Thursday 5 April 2012

It’s So Easy To Become A Criminal?


Disagree with RIAA? - A criminal!

The CEO of the Recording Industry Association of America has concluded that everyone who complained about the entertainment industry’s cunning plan to control the web is a criminal.
Cary Sherman has written in the New York Times that the campaign that was launched against the new copyright bills SOPA and PIPA was unfair. He insisted that Wikipedia and other opponents had fed Internet users with misinformation about what the bills really meant. Those have been claiming that SOPA and PIPA led to online filtering which would have put the United States on a par with such countries as China.

Cary Sherman pointed out that it wasn’t really the case. Perhaps, he means that online filtering in China was effected by the state, and the same would have been about these bills if they were enforced by the entertainment industry. Sherman emphasized that there was actually no difference between what was being touted in Stop Online Piracy Act and what happens when a US court, upon an accurate review of evidence, has ruled something to be unauthorized and when the authorities close down a shop fencing stolen products.

In response, industry observers point out that Sherman seems to be missing the fact that the bills in fact didn’t involve any evidence or courts at all. Indeed, the new legislation says that an individual could lose their online connections simply on the say so of the entertainment industry.

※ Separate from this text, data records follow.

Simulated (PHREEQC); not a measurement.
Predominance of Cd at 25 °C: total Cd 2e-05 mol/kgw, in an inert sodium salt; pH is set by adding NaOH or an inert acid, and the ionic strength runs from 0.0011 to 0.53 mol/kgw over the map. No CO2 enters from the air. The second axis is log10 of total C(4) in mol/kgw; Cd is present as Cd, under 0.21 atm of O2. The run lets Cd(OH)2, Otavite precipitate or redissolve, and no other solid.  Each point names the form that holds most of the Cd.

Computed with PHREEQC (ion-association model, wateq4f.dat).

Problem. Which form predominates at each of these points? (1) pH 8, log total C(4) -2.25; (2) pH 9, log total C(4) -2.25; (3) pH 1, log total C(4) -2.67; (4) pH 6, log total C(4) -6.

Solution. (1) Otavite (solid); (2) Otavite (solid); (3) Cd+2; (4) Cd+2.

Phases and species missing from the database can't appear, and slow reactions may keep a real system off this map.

Cary Sherman claimed that although some of the opponents of both bills were undoubtedly worried about the way the legislation would be interpreted, most of them were people who believed that the creative content should be free. He wondered how many of the opposing e-mails were from the same users who had previously attacked the websites of the Department of Justice, the Motion Picture Association of America, the Recording Industry Association of America, and many other outfits supporting anti-piracy laws in revenge to the recent seizure of a cyberlocker giant MegaUpload within the frames of an international digital piracy operation.

Sherman believes and wants everyone else to believe that it was hackers like the worldwide-known group Anonymous who engage in real filtering by stifling the speech of people with whom they disagree.